From there Elisha went up to Bethel. As he was walking along the road, some youths came out of the town and jeered at him. "Go on up, you baldhead!" they said. "Go on up, you baldhead!" He turned around, looked at them and called down a curse on them in the name of the LORD. Then two bears came out of the woods and mauled forty-two of the youths.
They weren't small children. They were most likely elder teens -- much like the young foul-mouthed punks that one sees on the streets calling out insults to passerbyers.
The Hebrew word rendered children derives from
naar used 235 times in the Hebrew Scriptures.
Naar is a very broad root word, and can have reference to anyone from a newborn child to an adult.
Furthermore, the Hebrew word rendered little comes from
qatan, and generally means young or small.
In commenting on this term in 2 Kings 2:23, the
Theological Wordbook of the Old Testament remarks:
Elisha being taunted (cf. qalas, qarah) by young lads (perhaps teen-age ruffians) (II Kgs 2:23) who as members of covenant families ought to have been taught Gods law whereby cursing his servant was tantamount to cursing him and rightly punishable by death (cf. qalal) (Harris, et al., 1980, 2:795).
Obviously, therefore, the immediate context in which
naar is used will determine the maturity of the subject so designated.
Likewise, they weren't killed by God. They were mauled and roughed up quite a bit by bears -- but left alive enough to learn not to be so stupid as to wish a prophet of God dead. If the bears had actually killed them in the process of mauling them, they would have said something the the effect of
mauled them and killed them.
An example of this can be
found in I Kings 13:26:When the prophet who had brought him back from his journey heard of it, he said, "It is the man of God who defied the word of the LORD . The LORD has given him over to the lion, which has mauled him and killed him, as the word of the LORD had warned him."
The young men of Bethel mocked Elisha. The Hebrew word
qalas means to scoff at, ridicule, or scorn. The term does not suggest innocent conduct.
Note the Lords comment elsewhere: ...they mocked the messengers of God, and despised his words, and scoffed at his prophets, until the wrath of Jehovah arose against his people, till there was no remedy (2 Chron. 36:16).
What most people don't realize is that when they said, "Hey bald head! Why don't you go on up there." they were making a double reference expressing their desire for Elisha's death and making fun of Elijah's ascension at the same time.
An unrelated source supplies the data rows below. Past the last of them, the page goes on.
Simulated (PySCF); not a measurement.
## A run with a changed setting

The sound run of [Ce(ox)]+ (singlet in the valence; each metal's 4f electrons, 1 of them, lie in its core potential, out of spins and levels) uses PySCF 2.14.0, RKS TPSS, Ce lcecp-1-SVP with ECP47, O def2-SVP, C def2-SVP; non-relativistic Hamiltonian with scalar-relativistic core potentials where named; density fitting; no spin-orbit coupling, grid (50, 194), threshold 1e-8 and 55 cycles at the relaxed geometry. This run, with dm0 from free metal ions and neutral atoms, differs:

It seems as though they didn't believe the account of Elijah going up in the whirlwind. They felt it was a fancy way of saying that he passed on and went to heaven. As such, they were saying, "Why don't you drop dead baldy!"
God apparently "allowed" the animals to correct their arrogance -- quite humorously I might add.
I pray that more people would read it and not treat it like another episode of Jerry Springer.